Predicting with CAREamics
Returning predictions
The simplest form of prediction is to call predict, which returns the predictions.
Checkpoint
By default, CAREamics uses a checkpoint callback that saves multiple checkpoints during training. Depending on the algorithm, the prediction method will either use the best checkpoint (the one with the lowest validation loss) or the last checkpoint (the one from the last epoch).
Noise2Void and Noise2Noise will use the last checkpoint, while the other algorithms will use the best checkpoint.
Choosing the checkpoint
Checkpoints can be specified by passing a checkpoint argument to the predict method.
It can be either a path to a checkpoint file or one of the keywords specified by
PyTorch Lightning (typically "best" or "last", see documentation).

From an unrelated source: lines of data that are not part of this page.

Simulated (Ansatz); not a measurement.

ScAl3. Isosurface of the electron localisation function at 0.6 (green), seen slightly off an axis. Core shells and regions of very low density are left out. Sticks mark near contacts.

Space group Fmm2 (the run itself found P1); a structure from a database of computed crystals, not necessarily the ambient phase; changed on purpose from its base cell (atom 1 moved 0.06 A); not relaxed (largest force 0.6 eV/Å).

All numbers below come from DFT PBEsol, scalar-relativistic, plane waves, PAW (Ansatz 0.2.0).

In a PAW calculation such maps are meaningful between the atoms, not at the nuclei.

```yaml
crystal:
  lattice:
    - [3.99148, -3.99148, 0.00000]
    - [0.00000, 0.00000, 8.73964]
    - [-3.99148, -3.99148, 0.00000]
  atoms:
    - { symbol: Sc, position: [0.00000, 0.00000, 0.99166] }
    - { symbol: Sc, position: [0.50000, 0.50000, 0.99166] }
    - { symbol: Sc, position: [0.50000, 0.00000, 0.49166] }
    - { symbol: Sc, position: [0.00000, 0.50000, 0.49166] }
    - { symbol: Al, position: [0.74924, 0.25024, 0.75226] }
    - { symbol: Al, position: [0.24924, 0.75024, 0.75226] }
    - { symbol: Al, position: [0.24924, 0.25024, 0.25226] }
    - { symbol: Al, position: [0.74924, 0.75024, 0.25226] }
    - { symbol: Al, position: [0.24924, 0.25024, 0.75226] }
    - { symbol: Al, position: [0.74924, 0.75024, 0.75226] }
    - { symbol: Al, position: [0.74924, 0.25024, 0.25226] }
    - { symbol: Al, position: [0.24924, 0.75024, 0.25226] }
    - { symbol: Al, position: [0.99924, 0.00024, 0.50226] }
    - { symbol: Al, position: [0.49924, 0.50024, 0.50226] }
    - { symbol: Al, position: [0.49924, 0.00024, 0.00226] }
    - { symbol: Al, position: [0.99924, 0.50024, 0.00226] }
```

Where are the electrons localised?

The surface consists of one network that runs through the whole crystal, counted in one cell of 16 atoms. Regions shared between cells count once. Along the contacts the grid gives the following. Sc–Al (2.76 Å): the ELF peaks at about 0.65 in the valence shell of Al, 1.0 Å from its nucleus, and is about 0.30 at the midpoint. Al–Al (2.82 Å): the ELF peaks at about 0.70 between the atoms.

predictions = careamist.predict(
pred_data=pred_data,
checkpoint="last", # or "best"
)
Noise2Void and Noise2Noise
Noise2Void and Noise2Noise models do not have a well-defined "best" checkpoint based on validation loss. Specify an explicit path if you want to use a specific checkpoint.
Tiling
For odd-sized or large images, tiling should be used. Tiling is enabled by passing
a tile_size to the prediction method.
predictions = careamist.predict(
pred_data=pred_data,
tile_size=[128, 128], # (1)!
tile_overlap=[48, 48], # (2)!
)
- The
tile_sizeneed not be equal to the training patch size. - Overlaps are optional, and default to
(48, 48)
Why use tiling?
If the images have dimensions that are not comaptible with the network architecture
(shape % 2**model_depth != 0), then tiling is required to ensure that the network
can process the images.
If the images are large, then they might simply not fit in memory and need to be processed as tiles.
What tiling size to choose?
The tiling size should be chosen based on the size of the images and the available
memory. A good starting point is to use a patch size that is a multiple of
2**model_depth. You can then play with batch_size to find the optimal memory
usage.
Note that the overlaps must be larger than the receptive field of the network.
Dimensions
Obviously, the tiling and overlaps must respect the dimensions of the images (2D or 3D).
Changing dataloading parameters
During prediction, you can change the dataloading parameters by passing them to the
predict method. The parameters batch_size and num_workers can be set through the predict function arguments, while any other parameters have to be changed through the configuration.
Data parameters
The data we want to predict on might be different from the training data, in terms of
axes or format. The predict method allows changing these parameters (axes,
data_type, channels, in_memory).
Here, let's say we trained from arrays of axes YX, and now want to predict with the
trained model on a TIFF file (we have a path pred_data_path) that has multiple
time-points. We need to set new_axes to SYX to specify the new axes order. We also
need to specify the new axes and data_type. Finally, we do not want to train in-memory.
predictions = careamist.predict(
pred_data=pred_data_path, # (1)!
axes="SYX",
data_type="tiff",
in_memory=False,
)
- Now, data is a path.
Coherence of the data parameters
Prediction data must have the same type content as the training data (we talk about the data being "in distribution"). That means that it cannot have different spatial axes or suddenly have more channels.
New data has channels
If the new data has channels, but the model was not trained on multiple channels,
then the channels parameter can be used to specify which channels to use for
prediction. For example, if the new data has 3 channels, but the model was
trained on single-channel data, then channels=[1] can be used to specify that
only the second channel should be used for prediction.
Predicting to disk
(soon)
CZI format
Prediction directly to disk is not available for CZI data.
Zarr format
Prediction directly to disk is with Zarr requires tiling to be enabled.